CCE, 11 août 1999, n° M.1637

COMMISSION DES COMMUNAUTÉS EUROPÉENNES

Décision

DB Investments/SPP/Öhman

CCE n° M.1637

11 août 1999

THE COMMISSION OF THE EUROPEAN COMMUNITIES,

1. On 9/7/99 the Commission received a notification of a proposed concentration pursuant to Article 4 of Council Regulation (EEC) n° 4064-89, by which the undertakings DB Investments (AXM) Limited ("DBI") (a wholly owned subsidiary of Deutsche Bank), Försäkringsbolaget SPP ("SPP") and Öhman Real Estate Fund No.1 AB ("Öhman") acquire joint control of the undertakings Fastighetsaktiebolaget Backlunda ("Backlunda") and Fastighetsaktiebolaget Minos ("Minos"), currently owned by Postens Pensionsstiftelse 1996 (a pension trust set up for the sole purpose of securing Sweden Post's pension liabilities for its employees and their next of kin).

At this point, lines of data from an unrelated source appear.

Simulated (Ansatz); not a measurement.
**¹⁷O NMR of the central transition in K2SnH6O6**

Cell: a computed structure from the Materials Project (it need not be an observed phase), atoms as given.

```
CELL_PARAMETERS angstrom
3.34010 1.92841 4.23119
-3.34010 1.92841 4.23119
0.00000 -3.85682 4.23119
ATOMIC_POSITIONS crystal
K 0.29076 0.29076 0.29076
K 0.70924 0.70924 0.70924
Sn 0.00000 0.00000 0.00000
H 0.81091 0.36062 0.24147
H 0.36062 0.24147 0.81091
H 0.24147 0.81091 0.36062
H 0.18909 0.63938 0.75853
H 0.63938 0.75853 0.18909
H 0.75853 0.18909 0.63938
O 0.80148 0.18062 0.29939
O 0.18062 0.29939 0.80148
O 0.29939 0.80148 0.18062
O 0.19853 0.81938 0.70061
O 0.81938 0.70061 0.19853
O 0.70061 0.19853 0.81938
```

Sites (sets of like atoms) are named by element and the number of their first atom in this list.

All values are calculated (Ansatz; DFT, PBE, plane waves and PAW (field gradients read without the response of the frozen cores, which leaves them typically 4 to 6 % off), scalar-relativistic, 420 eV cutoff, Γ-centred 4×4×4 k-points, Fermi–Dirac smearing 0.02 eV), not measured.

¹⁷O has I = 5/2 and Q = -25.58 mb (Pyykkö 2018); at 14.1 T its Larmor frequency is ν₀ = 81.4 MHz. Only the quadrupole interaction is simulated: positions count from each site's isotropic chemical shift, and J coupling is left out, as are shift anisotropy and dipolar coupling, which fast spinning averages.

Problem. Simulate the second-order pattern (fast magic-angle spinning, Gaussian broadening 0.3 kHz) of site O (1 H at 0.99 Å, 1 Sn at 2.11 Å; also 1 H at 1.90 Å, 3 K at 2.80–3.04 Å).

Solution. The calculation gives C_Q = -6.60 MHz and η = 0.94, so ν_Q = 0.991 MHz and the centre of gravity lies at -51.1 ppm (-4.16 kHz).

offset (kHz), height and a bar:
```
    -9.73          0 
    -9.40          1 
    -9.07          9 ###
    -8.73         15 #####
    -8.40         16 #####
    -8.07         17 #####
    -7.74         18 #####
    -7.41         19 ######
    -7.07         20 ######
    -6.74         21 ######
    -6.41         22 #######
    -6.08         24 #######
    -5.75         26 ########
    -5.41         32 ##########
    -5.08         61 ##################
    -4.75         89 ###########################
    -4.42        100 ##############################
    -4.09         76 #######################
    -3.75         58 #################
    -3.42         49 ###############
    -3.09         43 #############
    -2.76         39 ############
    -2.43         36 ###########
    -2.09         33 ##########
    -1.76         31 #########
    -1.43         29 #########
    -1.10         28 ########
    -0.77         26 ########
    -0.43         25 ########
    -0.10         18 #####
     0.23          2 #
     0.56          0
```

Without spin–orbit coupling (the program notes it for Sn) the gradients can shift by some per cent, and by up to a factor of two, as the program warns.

2. After examination of the notification, the Commission has concluded that the notified operation falls within the scope of Council Regulation (EEC) n° 4064-89 and does not raise serious doubts as to its compatibility with the common market and with the functioning of the EEA Agreement.

I THE PARTIES

3. Deutsche Bank is a full service bank and DBI, its subsidiary, a special investment vehicle formed for the purpose of the notified transaction. SPP is a large insurance company active in the Nordic countries. Öhman is a Swedish securities institution. The target companies Backlunda and Minos own, maintain and operate real estate business in different areas of Sweden, mainly used within the Sweden Post Group.

II THE OPERATION

4. Under the transaction, DBI, SPP and Öhman acquire joint control of the undertakings Backlunda and Minos, by way of purchase of shares in a newly created company constituting a joint venture. While the parent companies will hold substantially different shares in the joint venture (DBI 49,9 % of the shares and votes, SPP 40,1 % and Öhman 10 %), each of the parties will acquire joint control by way of veto rights going beyond those normally accorded to minority shareholders as means of investment protection. In particular, a number of strategic business decisions concerning the joint venture require an unanimous vote by the parties, such as, inter alia, the approval of the business plan. The purpose of the joint venture is to create an instrument for the parties' long-term investments in real estate in Sweden

III CONCENTRATION

5. The newly created company resulting from the operation will take over the target companies Backlunda and Minos, which are existing companies active on the market as fully autonomous economic entities. Accordingly, the operation will result in the constitution of a full-function joint venture. It thus constitutes a concentration within the meaning of article 3(1)b of the Merger Regulation.

IV COMMUNITY DIMENSION

6. The undertakings concerned have a combined aggregate world-wide turnover in excess of EURO 5,000 million (DB, EURO 38 882 million; SPP, EURO 1 551 million). Each of at least two undertakings concerned has a Community-wide turnover in excess of EURO 250 million (DB, EURO 28 124 million; SPP, EURO 1 551 million), but they do not achieve more than two-thirds of their aggregate Community-wide turnover within one and the same Member State. Therefore, the notified operation has a Community dimension. It does not constitute a co-operation case under the EEA Agreement.

V THE RELEVANT MARKET

The relevant product market

7. The operation involves the Swedish sector for real estate. In this respect, the acquired companies own, manage, acquire, sell and lease real estate properties. With respect to the product market definition, such a market may be divided into two segments, notably properties for commercial use and properties for residential use.However, the exact definition of the product markets may be left open since, even on the narrowest possible option, the operation will not have any appreciable competitive impact.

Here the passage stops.